More goodies for Developers in SQL Server 2008

A few days ago I wrote that I had learned about some of the new goodies in SQL Server 2008 that would be of interest to developers after watching Rick Dyess’ video, What about Developers? SQL Server 2008 and the Development Environment”

It must have been a busy day last December when another similarly enlightening email arrived in my inbox. Michael Campbell wrote a post for .NET Briefing entitled “SQL Server 2008: What’s New for Developers?”

Surprisingly there’s only a small overlap between the features that Rick highlights and those which Michael highlights, which means I get to learn more stuff! 🙂

While I have this in my inbox, I can’t find the post anywhere on the originating blog on the WindowsDevPro website, so I’ll highlight the things Michael wrote about:

The MERGE statement in t-sql lets you provide data for the database without having to predetermine if it’s an insert or an update. Today you first have to query to see if the primary key exists or not. If not, do an Insert, otherwise do an update. Very cool.

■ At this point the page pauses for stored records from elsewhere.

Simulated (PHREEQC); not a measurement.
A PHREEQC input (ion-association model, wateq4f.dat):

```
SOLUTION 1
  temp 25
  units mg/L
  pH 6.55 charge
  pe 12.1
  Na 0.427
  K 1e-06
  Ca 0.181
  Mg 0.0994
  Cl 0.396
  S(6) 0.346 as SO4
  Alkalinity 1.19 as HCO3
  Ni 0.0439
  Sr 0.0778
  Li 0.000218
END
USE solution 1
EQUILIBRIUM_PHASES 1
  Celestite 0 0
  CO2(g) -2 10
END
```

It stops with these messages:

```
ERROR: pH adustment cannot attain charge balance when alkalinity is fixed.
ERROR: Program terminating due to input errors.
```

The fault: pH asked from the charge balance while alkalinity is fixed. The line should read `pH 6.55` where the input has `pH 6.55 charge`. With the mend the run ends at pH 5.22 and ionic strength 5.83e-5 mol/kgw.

Table-Valued parameters lets you pass shaped data as parameters to a stored procedure. Cool again, or as Michaeal calls it, “wicked”.

While Rick also talked about the HierarchyID, Michael pointed out something interesting about it: What’s cool, or interesting, about this data type though, is that it’s an intrinsic CLR data-type – meaning that Microsoft is starting to leverage Common Language Runtime functionality natively. I wonder what other CLR additions we’ll see in the future.”

Intellisense, though I’m already a big fan of Red-Gate’s SQL Prompt, which constantly saves me from having to go poke around tables that I haven’t worked with in eons before I start building my queries, not to mention the help wiht operators and functions. I wonder how the built in Intellisense compares?

GROUPING SETS which work with teh GROUP BY clause to simplify grouping that you might otherwise perform by using a UNION ALL clause on a bunch of GROUP BY clauses.

XXL User Defined Data Types (the XXL is my term, not official). UDDTs can exceed 8000 bytes.